The Press Establishment does not like people who not only have the resources to take them to the cleaners, but do so. It’s bad enough having to settle with the likes of Jo Rowling at the door of the court, but when people like Max Mosley come back with claims of misrepresentation, that is too much for the poor dears. And that is what Mosley has done. So our free and fearless press has taken the usual action in response.
Max Mosley - objects to continual press dishonesty
That is, to no surprise at all, to talk well, but lie badly. So we get the Murdoch Times whining plaintively “Ex-F1 boss begins legal bid to limit free speech”, while downmarket sister title the Sun has gone with “MAX MUZZLEY Max Mosley has begun a legal bid to gag the Press forever over his S&M orgy”. Meanwhile, the Mail has brought readers “Max Mosley launches legal bid to scrub his notorious German-themed orgy from history in a chilling attack on Press freedom”. This is mostly untrue, but hey ho.
No-one can object to free speech, or even free dissenting speech, and Mosley does not. He does, however, take exception to the Murdoch and Rothermere press printing falsehoods about him on a regular basis (and talking about a matter which was judged to have been private when he took the Screws to the cleaners).
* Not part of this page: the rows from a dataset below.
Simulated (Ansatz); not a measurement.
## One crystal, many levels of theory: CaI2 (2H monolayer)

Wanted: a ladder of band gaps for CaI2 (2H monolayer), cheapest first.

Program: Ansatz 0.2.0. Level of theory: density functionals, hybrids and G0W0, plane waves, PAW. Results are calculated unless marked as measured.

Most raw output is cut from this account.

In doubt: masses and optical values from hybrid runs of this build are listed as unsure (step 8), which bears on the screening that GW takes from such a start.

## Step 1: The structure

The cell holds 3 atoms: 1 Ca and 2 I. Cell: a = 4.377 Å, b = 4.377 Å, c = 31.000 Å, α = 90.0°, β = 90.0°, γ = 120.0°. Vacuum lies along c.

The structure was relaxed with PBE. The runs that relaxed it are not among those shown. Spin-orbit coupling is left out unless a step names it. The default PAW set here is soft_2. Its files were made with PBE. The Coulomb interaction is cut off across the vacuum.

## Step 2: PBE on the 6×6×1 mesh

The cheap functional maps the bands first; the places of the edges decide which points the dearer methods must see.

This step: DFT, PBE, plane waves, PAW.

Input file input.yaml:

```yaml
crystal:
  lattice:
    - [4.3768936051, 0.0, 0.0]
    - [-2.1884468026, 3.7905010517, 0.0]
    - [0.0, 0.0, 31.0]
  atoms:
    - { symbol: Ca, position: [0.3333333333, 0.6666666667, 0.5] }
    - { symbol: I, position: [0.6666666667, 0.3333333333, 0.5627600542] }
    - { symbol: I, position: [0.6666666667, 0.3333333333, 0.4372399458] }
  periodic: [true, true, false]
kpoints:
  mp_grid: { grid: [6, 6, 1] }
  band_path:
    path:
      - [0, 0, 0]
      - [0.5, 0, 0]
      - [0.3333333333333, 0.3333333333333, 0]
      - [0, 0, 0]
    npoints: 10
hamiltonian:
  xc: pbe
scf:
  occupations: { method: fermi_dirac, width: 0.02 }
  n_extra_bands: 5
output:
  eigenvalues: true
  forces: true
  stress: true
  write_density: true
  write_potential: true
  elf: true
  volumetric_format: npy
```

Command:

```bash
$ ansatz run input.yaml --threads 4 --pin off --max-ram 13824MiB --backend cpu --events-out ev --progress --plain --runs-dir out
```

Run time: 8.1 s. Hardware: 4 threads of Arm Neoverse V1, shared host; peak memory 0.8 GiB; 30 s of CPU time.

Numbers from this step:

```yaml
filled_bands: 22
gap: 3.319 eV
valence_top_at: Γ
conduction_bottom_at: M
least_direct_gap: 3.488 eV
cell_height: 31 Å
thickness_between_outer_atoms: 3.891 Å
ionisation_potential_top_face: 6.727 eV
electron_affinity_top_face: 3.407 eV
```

So when the Times protests that he is “trying to ban newspapers from asserting that he personally funds or bankrolls Impress, the state-recognised press regulator, or can exert control or influence over it”, there is a gaping hole in their irony continuum opening up before their eyes. Mosley does not personally fund Impress, which is not “state recognised”, and cannot exert any influence upon it.
But it is when these less than totally august titles protest about potential use of Data Protection legislation that the biscuit is well and truly taken. The Mail has delegated this part of its fightback to Stephen “Miserable Git” Glover, who puts on his customary straight face and proclaims “[the DPA] was never intended to be applied to newspapers. This is a novel and terrifying development”. This is 100% certified bullshit.
Glover has, perhaps deliberately, forgotten the saga of Steve Whittamore, whose house in the Hampshire coast town of New Milton was turned over by the Police at the behest of the Information Commissioner in March 2003. Whittamore traded in information gathering, most of which was of an illegal nature. Driving licence details, bank statements, credit card details, criminal records, phone call records, Steve was the press’ main man.
Of 13,343 information requests made to Whittamore in the preceding three years, it was estimated that 11,345 were, as Nick Davies put it in Flat Earth News, “classified as being either certainly or very probably in breach of the Data Protection Act”. And Steve’s number one customer? Davies again: “it was the Daily Mail which was the most active single buyer - sixty-three Mail journalists had made a total of 985 requests (an average of at least one every single working day over the three years”. Hello Stephen Glover.
On that basis, Max Mosley and his legal team have good cause to invoke data protection law. The only reason the press is protesting is that someone out there is calling them out for pretending that law somehow doesn’t apply to them. It does.
All that Max Mosley is doing is to bring a dose of reality to the press. Good thing too.